On the internet I found this video:
http://www.huffingtonpost.com/2009/10/06/cab-vs-pedicab-road-rage_n_311303.html
It lies at the centre of the circled wagons of pop culture. It was linked to from bikesnobnyc. It was filmed outside of Dave Letterman’s studio. And of course the Fox video cameras were there because of the recent Letterman sex-blackmail scandal.
It documents a road rage incident, wherein two boofheads in baseball caps bash and berate each other to an accompanying cacophony of censorious bleeps.

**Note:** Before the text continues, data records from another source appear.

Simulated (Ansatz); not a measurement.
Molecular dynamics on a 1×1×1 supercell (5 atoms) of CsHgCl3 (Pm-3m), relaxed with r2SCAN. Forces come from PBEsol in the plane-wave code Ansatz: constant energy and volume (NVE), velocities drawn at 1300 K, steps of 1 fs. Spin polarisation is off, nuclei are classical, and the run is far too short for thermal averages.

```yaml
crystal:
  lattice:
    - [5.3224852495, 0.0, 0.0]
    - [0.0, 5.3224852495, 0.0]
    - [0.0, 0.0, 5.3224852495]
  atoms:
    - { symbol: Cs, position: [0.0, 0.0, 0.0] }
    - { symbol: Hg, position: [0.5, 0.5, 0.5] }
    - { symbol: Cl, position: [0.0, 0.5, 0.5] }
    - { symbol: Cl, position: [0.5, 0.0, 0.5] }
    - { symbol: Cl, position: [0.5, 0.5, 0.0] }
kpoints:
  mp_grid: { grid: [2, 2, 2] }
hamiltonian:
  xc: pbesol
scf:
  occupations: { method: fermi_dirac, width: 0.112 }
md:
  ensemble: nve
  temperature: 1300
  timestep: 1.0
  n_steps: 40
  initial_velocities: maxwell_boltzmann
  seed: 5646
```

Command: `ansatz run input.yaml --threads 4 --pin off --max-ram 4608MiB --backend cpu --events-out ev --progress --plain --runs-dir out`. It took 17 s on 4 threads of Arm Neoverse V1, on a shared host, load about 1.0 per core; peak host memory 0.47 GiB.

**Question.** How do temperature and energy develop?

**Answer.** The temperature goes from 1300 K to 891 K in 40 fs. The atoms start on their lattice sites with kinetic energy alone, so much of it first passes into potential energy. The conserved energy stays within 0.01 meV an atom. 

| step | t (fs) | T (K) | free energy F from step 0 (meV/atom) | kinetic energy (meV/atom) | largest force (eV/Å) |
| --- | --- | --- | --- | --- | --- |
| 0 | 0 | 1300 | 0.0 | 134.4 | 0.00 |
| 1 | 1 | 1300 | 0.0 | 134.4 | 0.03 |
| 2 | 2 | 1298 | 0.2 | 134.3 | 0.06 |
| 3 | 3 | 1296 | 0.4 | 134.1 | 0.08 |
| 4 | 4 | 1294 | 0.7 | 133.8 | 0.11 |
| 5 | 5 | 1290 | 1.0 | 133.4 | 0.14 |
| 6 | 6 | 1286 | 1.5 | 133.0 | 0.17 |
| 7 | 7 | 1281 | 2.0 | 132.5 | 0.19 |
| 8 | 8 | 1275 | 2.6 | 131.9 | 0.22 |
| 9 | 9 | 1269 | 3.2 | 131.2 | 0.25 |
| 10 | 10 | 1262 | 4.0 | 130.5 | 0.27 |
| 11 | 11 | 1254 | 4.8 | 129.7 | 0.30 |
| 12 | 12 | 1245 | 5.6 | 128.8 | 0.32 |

I want to look at the economics of what happens. One of the big streams of economics is called game theory, which is the study of what happens in strategic situations. It is like psychology or sociology, but economics lays claim to it.
Watch the video. There are two protagonists, a cyclocab rider, and a cab driver. When the video starts, the cyclist is leaning over his shoulder and yelling at the taxi.
Key incidents are:
a toot at 0:02 seconds;
a thrown beverage at 0:08 seconds;
a deliberate sideswipe at 0:11 seconds;
a window punch at 0:14 seconds;
an aggressive exit from the cab at 0:15 seconds;
an ineffective right hook at 0:16 seconds; and
an impressive leg grab at 0:19 seconds.
Stalemate then ensues from 0:20 to 0:48.
What makes this fight happen, I reckon, is escalation.
The yelling needn’t have led to the toot. The toot didn’t warrant the mocha-latte being tossed in the cab window. The beverage splatter was insufficient to justify the ram attack. If the cyclo guy had taken it out on the window less forcefully, the driver might not have exited the cab. If the driver hadn’t run at the cyclist, then the latter might not have thrown the wimpy, misdirected hook and been upended in the traffic.
Game theory suggests that escalation leads to a complete break-down of cooperation. It turns out the most effective punishment strategy is a game of tit-for-tat. Tit-for-tat gets plenty of attention from conflict scholars as a potential way to de-escalate the Israel Palestine conflcit.
Assuming they want the other guy to stand down, the New York boofheads should retaliate equivalently, not by escalating. Where punishment is equal to the crime a mutually beneficial outcome can be obtained.
In this video, the boofheads fail to make punishments equal to the crime. Why?
Perhaps they never did economics. Alternatively, perhaps they think that if they escalate sufficiently they can prove to the other one that they are a complete psycho that shouldn’t be meddled with.
In the end, the cyclist guy manages to send this signal, in an unexpected and hilarious fashion. That marks the beginning of a detente and eventually the end of proceedings. I refer you to 2:34, certainly the high point of the video.
Happy weekend!
I think it may have been a Starbucks Frappuccino.